Application of Diffraction Pattern Refinement Software for Analyses of Oxide Layers on Refractories

M. Černík, S. Štulrajter, J.Bounziová

 

U. S. Steel Košice, s.r.o., Útvar GM pre výskum a vývoj USSE, 044 54 Košice, Slovak Republic

mcernik@ sk.uss.com, sstulrajter@ sk.uss.com, jbounziova@ sk.uss.com

 

 

Refractories used in the push furnace and casting ladles are not only exposed to high temperatures, but also to the oxide materials, which are present in liquid slag and steel. Knowledge about changes in the structure in that part of the refractories, which come into contact with the liquid slag, has practical importance in operation of these facilities. The numerous refractories are used in real practice, which have a common basis consisting of single oxides such as Al₂O₃, MgO, CaO, ZrO₂, SiO₂ etc., because these materials together with the carbon  melt at high temperatures.

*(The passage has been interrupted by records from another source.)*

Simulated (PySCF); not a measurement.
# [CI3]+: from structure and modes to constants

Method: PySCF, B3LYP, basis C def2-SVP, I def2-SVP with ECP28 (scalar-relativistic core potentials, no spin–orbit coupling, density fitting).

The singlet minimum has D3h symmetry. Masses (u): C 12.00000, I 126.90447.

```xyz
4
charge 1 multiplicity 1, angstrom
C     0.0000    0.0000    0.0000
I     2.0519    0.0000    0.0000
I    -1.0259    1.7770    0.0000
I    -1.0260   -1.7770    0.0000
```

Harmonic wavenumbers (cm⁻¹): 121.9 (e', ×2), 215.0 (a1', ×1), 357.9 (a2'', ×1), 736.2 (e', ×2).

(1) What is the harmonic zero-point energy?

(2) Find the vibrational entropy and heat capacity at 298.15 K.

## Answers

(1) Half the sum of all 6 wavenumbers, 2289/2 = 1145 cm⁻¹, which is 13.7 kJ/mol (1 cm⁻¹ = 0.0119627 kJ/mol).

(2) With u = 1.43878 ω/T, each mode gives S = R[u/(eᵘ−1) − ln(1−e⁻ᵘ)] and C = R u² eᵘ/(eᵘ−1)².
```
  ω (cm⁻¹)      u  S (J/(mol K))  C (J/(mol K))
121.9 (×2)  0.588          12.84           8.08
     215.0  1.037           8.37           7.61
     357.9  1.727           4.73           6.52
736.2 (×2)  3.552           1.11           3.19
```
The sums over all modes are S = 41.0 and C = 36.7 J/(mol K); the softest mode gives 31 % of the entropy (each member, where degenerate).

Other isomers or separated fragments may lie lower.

Oxides forming the slag based on elements as: Fe, Al, Ca, Si, Mg, Na, K etc., in many cases significantly affect on the basic refractory materials. A number of new minerals and phases with real structures form in the affected interactive locations, their heterogeneity and ability to penetrate into the structure of basic refractories is the subject of continuous study, in which X-ray diffraction method is very useful. The refinement of X-ray records by Rietveld method is considered an essential practice of real material structure study. The TOPAS and AutoQuant software, which were employed to clarify the diffraction patterns are very powerful tools and allow solving a very difficult tasks. In normal use of the Search-Match programs, it have been considered as good results when 3 to 5 phase were qualitatively determined from the diffraction record, currently the software combination  allows accurate and quantitative determination of more then 10 phases in diffraction records. Experience shows that it is possible and necessary. In the figure 1 is shown an example the diffraction pattern of the refractory material in affected area, which in pure form contained only 75% Al₂O₃, 18% SiO₂ and 5% ZrO₂.

 

 

Figure 1.  X ray record from the affected area of refractory material.

 

The reality of structure has been shown also with change of lattice parameter, which depends on material type and on the distance from the oxide layer surface. These changes can be observed mainly in the spinel structure. Changes in spinel structure affected by oxide layer are qualitatively and quantitatively presented for selected refractories.

1.     J. Staroň, F. Tomšu, Žiaruvzdorné Materiály Výroba, Vlastnosti a Použitie. Slovmag a SMZ. 2000.